Of Berlin, bail-outs and Bollinger
You probably haven't been counting -- but I'm told that this week's meeting of EU leaders in Brussels is the 19th they've had since the debt crisis exploded. And as you'll have noticed, they haven't come up with a solution just yet.
In fact, quite the opposite. The tensions are greater, the differences deeper, the fears more profound than at any time since this whole wretched business began. And some commentators are wondering if it's not merely the survival of the euro that's at stake, but the survival of the European Union itself.
The deal they announced late last night -- to allow eurozone rescue funds to be used to prop up banks in trouble, without adding to a government's debt burden -- is unlikely to do more than offer a few days' respite. All the evidence of the past couple of years is that these mini-deals tend to be forgotten almost as soon as they've been agreed.
I remember for much of the 1990s traipsing around from EU capital to EU capital, sitting in cavernous media centres at summit meeting after summit meeting, as presidents and prime ministers drew up their master plan for a single currency that would somehow work without either political or fiscal union.
They gave the impression that they were driven by a deep conviction that political will alone would see it through. And -- for a time -- it did. What they didn't predict was that unlimited cheap credit in countries with weak economies would lead to an epidemic of rash lending (remember all those admiring articles about Ireland, the "Celtic tiger"?), which in turn would lead to a spectacular bust.
So now we are where we are. And no one -- not political leaders, nor central bankers, nor economists -- can agree on where we should go from here.
Take the idea of a European banking union, designed to coordinate banking regulation and oversight. This is how an article in The Independent summed up the current state of play: "Britain and Romania are in favour of a banking union but will not join it. France, Austria, Belgium and Cyprus want two tiers - one for the eurozone and one for the 27 EU nations. Others, including Luxembourg, would only support the idea if all 27 join it, while the Czech Republic, Denmark, Finland, Hungary, Lithuania, Netherlands and Sweden are against the plan."
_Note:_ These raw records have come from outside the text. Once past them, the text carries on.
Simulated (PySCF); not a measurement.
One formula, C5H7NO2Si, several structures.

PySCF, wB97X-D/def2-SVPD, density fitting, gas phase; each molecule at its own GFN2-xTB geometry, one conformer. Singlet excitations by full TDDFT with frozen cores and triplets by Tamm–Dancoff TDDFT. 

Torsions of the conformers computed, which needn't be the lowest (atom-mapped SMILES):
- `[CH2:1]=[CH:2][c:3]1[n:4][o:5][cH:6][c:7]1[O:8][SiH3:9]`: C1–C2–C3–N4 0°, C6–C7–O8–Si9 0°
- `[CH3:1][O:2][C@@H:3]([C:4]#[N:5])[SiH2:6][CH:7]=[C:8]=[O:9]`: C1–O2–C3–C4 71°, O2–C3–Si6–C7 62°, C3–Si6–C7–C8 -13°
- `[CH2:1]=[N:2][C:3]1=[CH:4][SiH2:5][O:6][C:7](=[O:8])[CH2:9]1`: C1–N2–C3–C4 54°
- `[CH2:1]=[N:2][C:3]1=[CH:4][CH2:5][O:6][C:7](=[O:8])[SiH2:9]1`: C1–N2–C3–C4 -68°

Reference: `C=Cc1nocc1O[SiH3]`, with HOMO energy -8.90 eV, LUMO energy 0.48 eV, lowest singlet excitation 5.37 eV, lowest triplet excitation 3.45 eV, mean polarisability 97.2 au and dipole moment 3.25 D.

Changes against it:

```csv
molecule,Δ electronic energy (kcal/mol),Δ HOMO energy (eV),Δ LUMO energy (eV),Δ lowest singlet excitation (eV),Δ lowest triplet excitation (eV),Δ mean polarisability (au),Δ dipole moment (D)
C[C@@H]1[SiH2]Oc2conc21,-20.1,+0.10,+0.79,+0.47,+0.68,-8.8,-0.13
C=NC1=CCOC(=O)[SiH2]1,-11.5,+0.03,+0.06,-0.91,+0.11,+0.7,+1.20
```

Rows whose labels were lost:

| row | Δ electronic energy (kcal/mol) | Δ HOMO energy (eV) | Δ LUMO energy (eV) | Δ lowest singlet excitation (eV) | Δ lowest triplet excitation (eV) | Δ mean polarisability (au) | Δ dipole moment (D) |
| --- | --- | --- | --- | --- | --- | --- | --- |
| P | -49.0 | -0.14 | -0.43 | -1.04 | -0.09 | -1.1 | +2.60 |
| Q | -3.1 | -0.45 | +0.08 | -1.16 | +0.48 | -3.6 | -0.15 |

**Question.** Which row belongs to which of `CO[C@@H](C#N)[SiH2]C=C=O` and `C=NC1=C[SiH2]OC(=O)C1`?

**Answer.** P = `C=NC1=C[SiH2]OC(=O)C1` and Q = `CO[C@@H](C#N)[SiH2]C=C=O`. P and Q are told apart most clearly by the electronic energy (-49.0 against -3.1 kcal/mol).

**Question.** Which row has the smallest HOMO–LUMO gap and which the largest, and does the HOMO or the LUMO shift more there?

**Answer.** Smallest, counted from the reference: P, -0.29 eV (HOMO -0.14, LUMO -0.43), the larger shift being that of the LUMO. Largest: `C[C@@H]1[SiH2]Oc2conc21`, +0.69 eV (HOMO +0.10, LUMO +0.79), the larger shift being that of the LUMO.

If you can find a way through that little lot, there are several well-paid officials in Brussels who would love to hear from you.
So what about eurobonds, which would in effect pool eurozone debts (ie make Germany pay them off)? In an uncharacteristically colourful phrase, the German chancellor Angela Merkel has dismissed the idea outright: "Not as long as I'm alive."
Here's what she suggests instead: "We need more Europe, we need not only a monetary union, but we also need a so-called fiscal union, in other words more joint budget policy ... And we need most of all a political union, that means we need to gradually give competencies to Europe and give Europe control."
The German view can be summed up easily enough: "You don't get something for nothing." If countries in trouble want help from Berlin, they'll have to offer up a chunk of sovereignty. To put it crudely, if you can't run your affairs without our help, fine, we'll run them for you.
Oh, and just in case you were thinking "Thank God the UK never joined the euro", along comes the banks' lending rate rigging scandal, described yesterday in the London financial newspaper City AM as "a disastrous own goal" for the City of London.
In the words of the paper's editor, Allister Heath: "Barclays and the entire banking industry have been badly damaged by the Libor manipulation scandal - and this time it is entirely a crisis of their own making ... The City's reputation as a trustworthy marketplace will take years to recover."
So you have moves in the eurozone to devise a system of greater oversight for banks and other financial institutions. You have a London financial services industry that makes a substantial contribution to the nation's wealth, now embroiled in a series of scandals (you haven't forgotten the NatWest IT melt-down, have you?) -- and a British prime minister who, because the UK is outside the eurozone, may find it increasingly difficult to make his voice heard when these things are discussed in Brussels.
At one time, there was much talk of creating a "variable geometry" Europe, with different nations opting in to different bits of the Union. John Major and Douglas Hurd were great proponents of the idea -- and with the passage of time, it may well look as if they were considerably more perceptive than their more mainstream EU colleagues.
If you want me to predict how this is all going to end, well, sorry, I can't. But I'm in good company: the respected constitutional historian Vernon Bogdanor ended an article in The Guardian yesterday with these words: "No one can predict what convulsions the eurozone crisis will cause. But its political ramifications are likely to prove both massive and fundamental."
Couldn't have put it better myself.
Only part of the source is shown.